I agree. I always said that the only way to fight piracy would be to provide a better service than the pirates. Things like Steam, GOG etc made me finally stop pirating games, as the better pricing (and frequent discounts), and the excellent convenience of things like digital copies, download speeds, cloud saving, auto updates, etc was just too good.
Same when Netflix appeared, it costed 12$ in my country, I gladly pay it to avoid having to keep schedule on where my favourite shows and movies are released, get the torrents, hunt subtitles.
But the entertainment industry just couldn't call it a win, and is pushing it too far.

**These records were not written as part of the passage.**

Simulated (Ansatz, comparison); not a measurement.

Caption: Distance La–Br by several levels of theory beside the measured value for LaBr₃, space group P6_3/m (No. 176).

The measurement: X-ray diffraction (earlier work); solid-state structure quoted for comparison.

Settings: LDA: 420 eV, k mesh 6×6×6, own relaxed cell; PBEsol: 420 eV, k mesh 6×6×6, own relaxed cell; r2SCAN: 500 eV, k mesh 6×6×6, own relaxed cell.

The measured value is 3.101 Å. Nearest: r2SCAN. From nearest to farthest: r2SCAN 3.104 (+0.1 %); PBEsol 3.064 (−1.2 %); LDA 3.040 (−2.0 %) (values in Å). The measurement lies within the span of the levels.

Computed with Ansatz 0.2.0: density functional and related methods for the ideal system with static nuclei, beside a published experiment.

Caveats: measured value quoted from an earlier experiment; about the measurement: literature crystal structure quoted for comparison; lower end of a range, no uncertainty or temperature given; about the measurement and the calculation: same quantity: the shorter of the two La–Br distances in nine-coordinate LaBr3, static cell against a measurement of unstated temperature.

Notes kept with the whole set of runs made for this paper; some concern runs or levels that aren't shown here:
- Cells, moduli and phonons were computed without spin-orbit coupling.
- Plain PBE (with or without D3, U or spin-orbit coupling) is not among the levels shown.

Too many games are now sold in 12$ chunks called "DLC" and are starting to cost up to 100/150$ or even more to get the "full" game. An increasing number of publishers are cutting their games into these chunks more and more. And suddenly the torrent temptation is coming back again. I remember when a game "expansion" was a significant amount of new content (think Dawnguard or Dragonborn expansions for Skyrim). Now a similarly priced DLC is something like a couple new animals for Planet Zoo (you know it's coming), or a new race for Stellaris.
Same for streaming services, now there's already a bunch of them, content is being split between them as "exclusives", and while I'll gladly pay 12$ or even 20/30$ for a streaming service where I could watch anything I wanted, I sure as heck won't be paying 10/15% for each of the 10+ increasing different services. And like in games, I'm already feeling the torrent temptation coming back.